Bob Lewis
Columnist

A de-ethics pill?

analysis
Jan 13, 20054 mins

Dear Bob: I know that there were many letters and viewpoints on ethics in the past, but I have a (hopefully) simple question. No more debate about good and evil or right and wrong. But first a little background. I’ve been involved in several different projects with several different organizations with publicly funded budgets of more than $10 million. Every one has failed to live up to even the most modest expec

Dear Bob:

I know that there were many letters and viewpoints on ethics in the past, but I have a (hopefully) simple question. No more debate about good and evil or right and wrong. But first a little background. I’ve been involved in several different projects with several different organizations with publicly funded budgets of more than $10 million. Every one has failed to live up to even the most modest expectations in terms of the benefits received by the targeted constituencies. I’ve been on the technical side of these projects, high enough up the food chain to observe the cause and effect that predicated doom, but not high enough to avert it. We’ve successfully pushed the technical envelope on all of these projects but the unethical self-serving and egotistical actions of some of the people in positions of authority have snatched defeat from the mouth of victory. The result is that, to the detriment of my family, I’ve walked away from jobs that pay significantly more than I now make through my inability to work for “unethical” employers.

Now for the question:

Is there a matrix or formula or pill that can help me draw a line between what is unacceptably unethical and what is in my family’s best interest and should be swallowed even though it leaves a bad taste.

I saw a bumper sticker that read “I used to care, but now I take a pill for that”. I don’t want to stop caring, but I’m a little gaunt from jousting at windmills.

Sign me,

Euthanized by Ethics

Dear Euthanized …

There’s no magic pill. There isn’t even a magic formula. One perspective that might help is to remember who your customer is.

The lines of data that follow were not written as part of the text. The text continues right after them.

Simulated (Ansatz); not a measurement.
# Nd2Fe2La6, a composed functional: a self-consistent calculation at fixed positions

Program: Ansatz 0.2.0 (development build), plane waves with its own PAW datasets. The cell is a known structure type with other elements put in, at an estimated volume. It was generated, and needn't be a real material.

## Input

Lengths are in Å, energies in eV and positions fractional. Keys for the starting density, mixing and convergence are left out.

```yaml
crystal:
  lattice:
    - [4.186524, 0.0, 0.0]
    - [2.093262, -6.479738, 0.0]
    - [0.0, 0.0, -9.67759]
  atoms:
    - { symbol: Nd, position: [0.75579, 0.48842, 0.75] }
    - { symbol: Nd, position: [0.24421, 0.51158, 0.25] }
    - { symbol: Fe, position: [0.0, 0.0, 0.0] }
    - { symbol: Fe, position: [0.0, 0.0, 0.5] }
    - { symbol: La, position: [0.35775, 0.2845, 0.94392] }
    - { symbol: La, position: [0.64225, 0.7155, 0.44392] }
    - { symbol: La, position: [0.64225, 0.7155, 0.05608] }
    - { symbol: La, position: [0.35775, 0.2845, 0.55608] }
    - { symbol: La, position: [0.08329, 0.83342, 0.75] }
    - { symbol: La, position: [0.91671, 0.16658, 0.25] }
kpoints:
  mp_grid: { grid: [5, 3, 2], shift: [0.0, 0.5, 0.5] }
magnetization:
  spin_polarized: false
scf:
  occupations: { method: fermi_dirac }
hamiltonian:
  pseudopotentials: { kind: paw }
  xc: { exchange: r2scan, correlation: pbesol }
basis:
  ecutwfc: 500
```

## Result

Not your company’s customer, department’s customer, or what have you. In a very real sense, you’re a service provider who has your employer as a client. So far as ethics are concerned, I look at it from the perspective of landscape architecture. If I was in that business and a client told me she wanted her lawn cut one-half-inch long and dyed purple, I’d have an ethical, or at least a professional obligation to say, “You need to know that doing this will, in a week or so, kill your entire lawn – I don’t think it’s a good idea.” If my client still wants to do it for some reason, what the heck – it’s her lawn, not mine, and I’ve warned her of the consequences.

If, on the other hand, my client asked that I dump a half-ton of arsenic on her lawn for some reason or other, I’d have an ethical (and legal) obligation to do nothing of the kind, since the result would be arsenic in the groundwater, a large risk of poisoning the neighbors’ children and pets, and so on.

How that fits is this: If your employer has decided on a course of action (and your employer’s decisions are simply the aggregate of the decisions made by everyone with the authority and inclination to do so) you’re violating no ethical rule I know of by following that course of action. Failing to do so is the more questionable course of action.

Which is to say, there’s a big difference, ethically, between a course of action likely to fail and one likely to do harm. The former is simply pointless – it’s the latter that’s unethical. (As for the shareholders, who are usually mentioned in this context – hey, they’re the owners. They’re supposed to make sure the right people are managing the company and making its decisions, not you. If they do a bad job of it, it isn’t your problem beyond the usual reasons that a shrinking company is a difficult employer.)

So the ethical test is whether the end-result of the action does no harm outside the company – to customers, bystanders, and fellow employees (who these days are clearly outside the company in most cases). If the course of action is illegal or immoral in your eyes, you should walk away.

There is, of course, a different test than the ethical one: The short-term benefit of gainful salary contrasted with the long-term cost of associating yourself with a train wreck. For reasons of enlightened self-interest, avoiding the wreck is usually a very good idea.

It isn’t a pill, but it may take some of the stress out of such things.